Tom has been wanting to visit the Okefenokee National Wildlife Refuge ever since we first came to St. Simons Island. The main Visitors Center is only an hour away, so we piled in the van for a road trip with Mom and Dad. Tom and I don’t normally spend a lot of time in National Wildlife Refuges. They are administered by the Fish and Wildlife Service branch of the Department of the Interior. We have all we can do visiting National Park sites, so we tend to skip anything else.
But Tom really wanted to go – so we went. And it was about what I expected: a swamp. Swamps may have their charms, but I don’t see it. Yes, there are lots of birds and the fishing might be great. But there are also alligators and snakes and lots of smelly, stagnant water.
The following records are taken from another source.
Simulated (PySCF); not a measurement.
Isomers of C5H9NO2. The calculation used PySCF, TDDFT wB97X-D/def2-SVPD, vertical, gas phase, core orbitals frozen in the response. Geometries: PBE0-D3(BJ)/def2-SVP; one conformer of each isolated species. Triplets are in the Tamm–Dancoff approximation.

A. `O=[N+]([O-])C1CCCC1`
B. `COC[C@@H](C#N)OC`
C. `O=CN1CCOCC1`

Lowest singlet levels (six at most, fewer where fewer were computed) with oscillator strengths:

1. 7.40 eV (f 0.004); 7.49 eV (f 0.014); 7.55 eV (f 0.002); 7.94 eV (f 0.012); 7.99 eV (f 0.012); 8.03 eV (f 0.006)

We started at the Richard Bolt Visitor Center, which is the main park entrance. Richard Bolt was an employee of the park who died in a fire there. Because the swamp has lots of peat, it is subject to frequent fires that burn for a while. On the day we visited, they were setting some controlled fires to burn away underbrush.
The Visitors Center was particularly uninformative. We watched the movie – mostly frogs and alligators croaking – maybe 10 words in the whole thing and no information. The Visitors Center lacked historical information and good exhibits. Very disappointing. The volunteer at the desk kept encouraging us to take a concessionaire’s boat ride and eat at the concessionaire’s small diner. We weren’t interested in either of those things.
We enjoyed a drive along the Swamp Island Drive, reading a nice brochure with information that corresponded to numbers along the drive. Several times we got out of the car to check out the area described and saw alligators and other wildlife. We explored the Chesser Island Homestead, named for the family who built a home on the 592 acre island. Tom and I walked along the Boardwalk and climbed Owls Roost Tower for a great view of – more swamp. Can you tell swamps aren’t my favorite thing? I can’t imagine choosing to live in one like the Chesser family.
The Okefenokee National Wildlife Refuge is 630 square miles of swamp. The Okefenokee Swamp was designated a World Heritage Site in 1974 because of the diversity of life found there. “Okefenokee” means “trembling earth,” a name given the swamp by the Native Americans who lived nearby. Two rivers flow out of the Okefenokee Swamp. The St. Marys River flows east to the Atlantic Ocean. The Suwannee River flows south through Florida into the Gulf of Mexico.
If you want to get away from it all on the crowded east coast, the Okefenokee Swamp is a good place to go. There are 354,000 acres of wilderness with no cell service and no roads. But you better take a canoe or kayak too, because there isn’t a lot of dry ground.